While reading Terence Tao's book on Analysis I had some questions regarding the implication of the Peano Axioms.
After writing the following four axioms (which I will write without changing their original numbering),
Axiom 2.1
$0$ is a natural number.
Axiom 2.2
If $n$ is a natural number then $n{+\!+}$ is also a natural number. (Here $n{+\!+}$ denotes the successor of $n$ and previously in the book the notational implication has been bijected to the familiar $1, 2\ldots$).
Axiom 2.3
$0$ is not the successor of natural number; i.e. we have $n{+\!+}\neq 0$ for every natural number $n$.
Axiom 2.4
Different natural numbers must have different successors; i.e., if $n, m$ are natural numbers and $n\neq m$, then $n{+\!+}\neq m{+\!+}$.
Now let me quote the portion of the text from which my question arises,
"As one can see from this proposition, it now looks like we can keep all of the natural numbers distinct from each other. There is however still one more problem: while the axioms (particularly Axioms $2.1$ and $2.2$) allow us to confirm that $0,1,2,3,\ldots$ are distinct elements of $\mathbb{N}$, there is the problem that there may be other "$\color{red}{\text{rogue}}$" elements in our number system which are not of this form:...

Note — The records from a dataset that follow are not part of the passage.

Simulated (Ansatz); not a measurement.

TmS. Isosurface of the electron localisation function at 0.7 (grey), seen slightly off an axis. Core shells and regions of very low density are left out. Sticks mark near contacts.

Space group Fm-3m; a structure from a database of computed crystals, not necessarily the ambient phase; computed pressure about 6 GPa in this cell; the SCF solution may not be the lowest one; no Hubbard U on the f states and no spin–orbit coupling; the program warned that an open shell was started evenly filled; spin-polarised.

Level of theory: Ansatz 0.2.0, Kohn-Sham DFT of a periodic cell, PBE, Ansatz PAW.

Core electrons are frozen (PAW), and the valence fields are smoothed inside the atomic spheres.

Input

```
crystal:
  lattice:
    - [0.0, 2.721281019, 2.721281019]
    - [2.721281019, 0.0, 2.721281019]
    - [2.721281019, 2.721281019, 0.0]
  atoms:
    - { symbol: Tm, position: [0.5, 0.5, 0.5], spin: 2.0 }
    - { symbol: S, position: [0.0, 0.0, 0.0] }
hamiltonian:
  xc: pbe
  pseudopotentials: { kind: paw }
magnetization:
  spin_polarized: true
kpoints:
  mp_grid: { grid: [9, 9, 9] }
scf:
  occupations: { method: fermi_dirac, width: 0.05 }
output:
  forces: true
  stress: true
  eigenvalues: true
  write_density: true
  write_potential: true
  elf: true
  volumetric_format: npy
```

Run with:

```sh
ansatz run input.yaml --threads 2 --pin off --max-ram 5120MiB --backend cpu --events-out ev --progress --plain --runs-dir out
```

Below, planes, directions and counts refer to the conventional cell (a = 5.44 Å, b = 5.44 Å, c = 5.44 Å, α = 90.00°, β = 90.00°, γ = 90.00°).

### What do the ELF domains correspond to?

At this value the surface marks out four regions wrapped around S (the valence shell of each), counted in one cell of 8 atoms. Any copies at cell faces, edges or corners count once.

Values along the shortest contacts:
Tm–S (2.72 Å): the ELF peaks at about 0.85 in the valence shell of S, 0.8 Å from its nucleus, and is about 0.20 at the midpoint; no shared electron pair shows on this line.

...What we want is some axiom which says that the only numbers in $\mathbb{N}$ are those which can be obtained from $0$ and the increment operation - in order to exclude elements such as $0.5$. But it is difficult to quantify what we mean by "can be obtained from" without already using the natural numbers, which we are trying to define. Fortunately, there is an ingenious solution to try to capture this fact:
Axiom 2.5
Let $P(n)$ be any property pertaining to a natural number $n$. Suppose that $P(0)$ is true, and suppose that whenever $P(n)$ is true, $P(n{+\!+})$ is also true. Then $P(n)$ is true for every natural number $n$.
The informal intuition behind this axiom is the following. Suppose $P(n)$ is such that $P(0)$ is true, and such that whenever $P(n)$ is true, then $P(n{+\!+})$ is true. Then since $P(0)$ is true, $P(0{+\!+}) = P(1)$ is true. Since $P(1)$ is true, $P(1{+\!+}) = P(2)$ is true. Repeating this indefinitely, we see that $P(0), P(1), P(2), P(3),$ etc. are all true- however this line of reasoning will never let us conclude that $P(0.5)$, for instance, is true. $\color{blue}{\text{Thus Axiom 2.5 should not hold for number systems which contain}}$ "$\color{blue}{\text {unnecessary}}$"$\color{blue}{\text {elements such as $0.5$.}}$
My questions are precisely regarding the colored statements.
How can we assume the existence of "$\color{red}{\text{rogue}}$" elements in our number system? To be precise, how can one who doesn't know anything about the number system and the numbers try to convince himself of the existence of such elements?
Which $P(n)$ only holds for the natural numbers? In other words, how the addition of the fifth axiom resolves the problem of the rogue elements?
Added:-
After reading the various answers below, I think that I should elaborate why the answers below doesn't completely satisfy me.
What KSmarts said in response to my first question seems circular to me. To quote from his answer,
Suppose that in addition to the expected natural numbers $0,1,2,$ etc $\color{green}{\color{green}{\text{there are numbers}}\ a,b, \color{green}{\text{and}}\ c \ \color{green}{\text{so that}}\ a{+\!+}=b, b{+\!+}=c,\ \color{green}{\text{and}}\ c{+\!+}=a}$. This does not contradict any of the first four axioms, so it is a valid construction under those axioms. However, it does not correspond to what we expect of the natural numbers, so there is another axiom to restrict this construction.
The colored portion is the reason for which I think that the answer is circular. Precisely my question is that how do we convince someone the existence of those $a,b,c$'s who doesn't know anything about the numbers?
Hurkyl raised a good point which tries to resolve the above question,
For your first question, it's not that we assume that rogue elements exist, it's that we cannot assume they do not exist. If we wish that they do not exist, we must choose a definition that allows us to prove it.
"...it's that we cannot assume they do not exist." Exactly! But in my view we can choose a definition to "prove" that such rogue elements don't $\color{darkviolet}{\text{only when}}$ we know the properties of those elements. For then we can "construct" the definition in a way which excludes the possibility of such rogue elements.
So,
How can we know the properties that only belongs to the rogue elements, unless we have a proper idea of the nature of those rogue elements?
And it's precisely in the light of this question that my second question naturally arises. If we know the properties of the rogue elements, then we can define the property $P$ to be the "complement" of the properties which satisfy question my last question.